The focus of the upper left quadrant of the aqal model, the individual and inner, is on what is alive in immediate awareness.
And the various practices here, such as meditation, prayer and especially self-inquiry, are all about radical subjectivity: what is alive right here and now, outside of any filters of thoughts – such as ideas, expectations, memories?
Headlessness
Headlessness is one way to explore this radical subjectivity. Is there really a head here in immediate experience?
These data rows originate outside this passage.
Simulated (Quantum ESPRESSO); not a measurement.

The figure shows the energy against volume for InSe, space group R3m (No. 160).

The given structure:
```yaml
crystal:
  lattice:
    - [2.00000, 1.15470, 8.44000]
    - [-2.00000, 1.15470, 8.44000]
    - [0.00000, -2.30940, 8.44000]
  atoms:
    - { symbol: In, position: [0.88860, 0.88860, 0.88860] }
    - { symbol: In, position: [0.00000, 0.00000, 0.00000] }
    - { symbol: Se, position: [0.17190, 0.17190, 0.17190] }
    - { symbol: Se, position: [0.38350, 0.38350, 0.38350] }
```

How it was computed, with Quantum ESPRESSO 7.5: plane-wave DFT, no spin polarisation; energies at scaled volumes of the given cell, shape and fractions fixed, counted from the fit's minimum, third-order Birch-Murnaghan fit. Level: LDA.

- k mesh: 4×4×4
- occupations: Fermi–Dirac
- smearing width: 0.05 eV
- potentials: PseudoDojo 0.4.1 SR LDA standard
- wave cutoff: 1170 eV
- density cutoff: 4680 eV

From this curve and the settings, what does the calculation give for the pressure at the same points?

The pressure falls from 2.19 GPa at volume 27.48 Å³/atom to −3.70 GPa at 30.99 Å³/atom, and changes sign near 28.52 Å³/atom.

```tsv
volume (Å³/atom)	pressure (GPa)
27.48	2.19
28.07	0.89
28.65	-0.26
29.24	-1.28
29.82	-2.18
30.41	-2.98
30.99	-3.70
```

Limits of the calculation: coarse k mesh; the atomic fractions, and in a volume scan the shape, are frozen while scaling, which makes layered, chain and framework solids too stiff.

All I can find are some sensations arising in space, coming and going, and a fuzzy pink blob where others see my nose, but there is no head here. The idea of a head is just that, an idea superimposed on an area of space. There is just space here, allowing anything and everything to arise, to come and go on their own: sensations, sounds, sights, thoughts, this body, arms, hands, desk, screen, window, a dog barking. There is capacity for the world, and the world arising.
Deepening familiarity
And as there is a deepening into this exploration, through meditation, prayer or self-inquiry, there is a deepening familiarity with what we find:
The seen, including this human self, is within space and time, come and go on its own, and there is no I to be found anywhere. How can there be an I there, if it is seen? If there is an I anywhere, it must be in the seeing itself.
The seeing transcends yet embraces time, space and the seen. It is free from the seen, from space and time. It is free from this human self. At the same time, is there really a separation here? Where do I as seeing end and Other as the seen begin? I cannot find that line anywhere.
So there is an early noticing of the Oneness of seeing and seen. They distinct from each other, yet not quite two.
When the sense of I was placed on the seen, there was a sense of I and Other within the seen, within form. Now, when the sense of I is placed on the seeing, there is a sense of I and Other as seeing and seen. Yet, the boundary between the two is not to be found anywhere. Maybe the whole sense of I is superimposed on the seeing and seen? Maybe it comes from the belief in the idea of I, which then the seeing and the seen is filtered through in different ways?
As this is explored, and it becomes more clear how the mechanisms of samsara (a sense of I and Other, of duality) functions and that there is no I to be found anywhere in seeing or seen, it sets the stage for a Ground awakening.
The Ground awakens to itself, as the Ground of seeing and seen, as emptiness and form, as emptiness dancing, absent of I anywhere. The whole sense of an I and a center falls away, and there is only the totality – without center anywhere, so with a center everywhere.
Always already
The irony is that this is what was alive in immediate awareness all the time. It was never not alive to itself.
Yet, since it was not taken seriously, since what was alive in radical subjectivity was not trusted, it remained in the background, overshadowed and (apparently) blocked out by a sense of I and Other, created by the belief in the idea of I, formed by what was being taught by society and those around us.
What is always already here, in immediate awareness, in radical subjectivity, was not trusted, so could not emerge into the foreground. Until it had been explored so thoroughly that the sense and filter of I fell away.
Radical subjectivity
In this sense, spiritual practice is all about radical subjectivity.
What is alive in immediate awareness? What is already alive here now, free from expectations, beliefs, ideas, memories, stories? How does it look when I gradually learn to differentiate what already is from how it is colored by ideas? How does it look, when thoughts arise as just thoughts, along with everything else?